09 March 2008

1932 National League

Chicago won the pennant in a close race with Pittsburgh, as Brooklyn ran third. Philadelphia was a surprise 4th. The second division was Boston (at .500), New York and St. Louis (tied with 82 losses) with Cincinnati dead last. The Cubs switched managers, replacing Rogers Hornsby with Charlie Grimm for the stretch run, which culminated in a furious Cubs charge to the finish.

Lefty O'Doul won the batting title at .368, followed by Bill Terry at .350. Mel Ott edged O'Doul by one point in on-base, and Chuck Klein led in slugging and OPS. Klein led with 152 runs and 226 hits in Philadelphia's bandbox of a ballpark, and tied Ott with 38 homers. Teammate Don Hurst led with 143 RBI, beating out Klein by six. Klein also led with 20 steals. Paul Waner led with 62 doubles and Babe Herman with 19 triples.

Lon Warneke led pitchers with 22 wins and a 2.37 ERA, while Dizzy Dean led with 191 strikeouts. Watty Clark won 20 and Guy Bush 19. Carl Hubbell was second with a 2.50 ERA and Huck Betts third at 2.80. Hubbell was second in strikeouts at 137.

Win Shares leaders, players; Lefty O'Doul (Brooklyn) and Mel Ott (New York) 33, Bill Terry (New York) and Paul Waner (Pittsburgh) 32, Chuck Klein (Philadelphia) 31, Wally Berger (Boston) 26, Babe Herman (Cincinnati) 24, Billy Herman and Riggs Stephenson (Chicago), Don Hurst (Philadelphia) and Lloyd Waner (Pittsburgh) 23 each.

WS leaders, pitchers; Lon Warneke (Chicago) 31, Carl Hubbell (New York) 25, Dizzy Dean (St. Louis) 24, Red Lucas (Cincinnati) 23, Larry French (Pittsburgh) 22, Watty Clark (Brooklyn) 20, Huck Betts (Boston) 18, Tom Zachary (Boston) 17.
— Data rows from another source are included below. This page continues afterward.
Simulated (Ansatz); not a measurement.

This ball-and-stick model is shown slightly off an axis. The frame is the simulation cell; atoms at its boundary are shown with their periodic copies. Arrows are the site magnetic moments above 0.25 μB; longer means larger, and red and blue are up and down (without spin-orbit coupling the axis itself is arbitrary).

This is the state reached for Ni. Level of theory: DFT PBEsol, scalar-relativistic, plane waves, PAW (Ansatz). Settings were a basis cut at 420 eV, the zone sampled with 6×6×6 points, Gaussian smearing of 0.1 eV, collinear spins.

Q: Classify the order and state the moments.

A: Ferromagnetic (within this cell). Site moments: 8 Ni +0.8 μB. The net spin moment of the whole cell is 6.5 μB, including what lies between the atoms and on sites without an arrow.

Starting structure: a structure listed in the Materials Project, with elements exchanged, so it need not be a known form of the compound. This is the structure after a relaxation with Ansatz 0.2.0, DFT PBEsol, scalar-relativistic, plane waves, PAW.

WARP3: Ott 9.7, O'Doul 7.3 (last big year), Terry and Babe Herman 6.9, Dick Bartell (Philadelphia) 6.1, Klein and Pie Traynor (Pittsburgh) 5.4, P. Waner and Arky Vaughan (also Pittsburgh) 4.9, Gabby Hartnett (Chicago) 4.8, L. Waner 4.6 (best year), Tony Piet (Pittsburgh) 4.4, Danny Taylor (Brooklyn) 4.3, Berger, Hurst (career year), and Pinky Whitney (Philadelphia) 4.2, Billy Herman (rookie, I believe) and Tony Cuccinello (Brooklyn) 4.1, Stephenson 4.0.

Pitchers, Hubbell 9.0, Dean 8.1 (rookie year), Warneke 7.5 (breakthrough year), Lucas 6.5, Clark 5.0 (last big year), Bill Hallahan (St. Louis) 4.4, Betts and Zachary (last good year) 4.3, Ben Cantwell (Boston) and Tex Carleton (St. Louis) 4.1.

WAR, position players: Ott 8.3, Terry 7.4, Klein 7.3, O'Doul and Herman 6.8, Waner 5.8, Hurst 5.2, Bartell 4.5, Berger 4.2, Vaughan 3.9, Wilson and L. Waner 3.7. Pitchers: Warneke 7.2, Hubbell 6.8, Dean 5.1, Lucas 4.9, Rhem 4.3, Betts 4.2, Holley, Swetonic, and Zachary 3.7, Clark 3.4.

Actual MVP vote (top 10):
Place Name Team Points
1 Chuck Klein PHI 78
2 Lon Warneke CHC 68
3 Lefty O'Doul BRO 58
4 Paul Waner PIT 37
5 Riggs Stephenson CHC 32
6 Bill Terry NYG 25
7 Don Hurst PHI 24
8 Pie Traynor PIT 17
9 Billy Herman CHC 16
10 Mel Ott NYG 15

Best player: Mel Ott. This was the first MVP award Ott was jobbed out of, though it wouldn't be the last. Chuck Klein won by leading in HR and hits, even though he played in the best hitters' park in the league. But, his team played a surprising .500 (78-76) and finished 4th, while Ott's Giants were a disappointing 6th (tied), but only 6 games worse than the Phils. Ott was the leader in OBP, and in OPS+. Ott finished with a stat line of .318-38-123. Put Klein #2 with his .348-38-137. Batting champ Lefty O'Doul is #3 at .368-21-90, and Bill Terry ranks #4 with a .350-28-117 line. Paul Waner and his .341 average #5.

Best pitcher: Lon Warneke pitched the Cubs to the pennant and led the league in wins and ERA. He was 22-6, 2.37 in his first full season. Carl Hubbell ranks #2 with his 18-11 record and 2.50 ERA. Red Lucas #3 despite his 13-17 record for a last-place team, but with a 2.94 ERA. Dizzy Dean 4th with an 18-15 record, Watty Clark 5th with 20 wins.

Best rookie: Dizzy Dean. The Cardinals slid from the pennant to the second division, but came up with a prize pitcher in Ol' Diz.

Best manager: Could be Grimm, but I'll give it to Burt Shotton for a full-season surprise in Philly.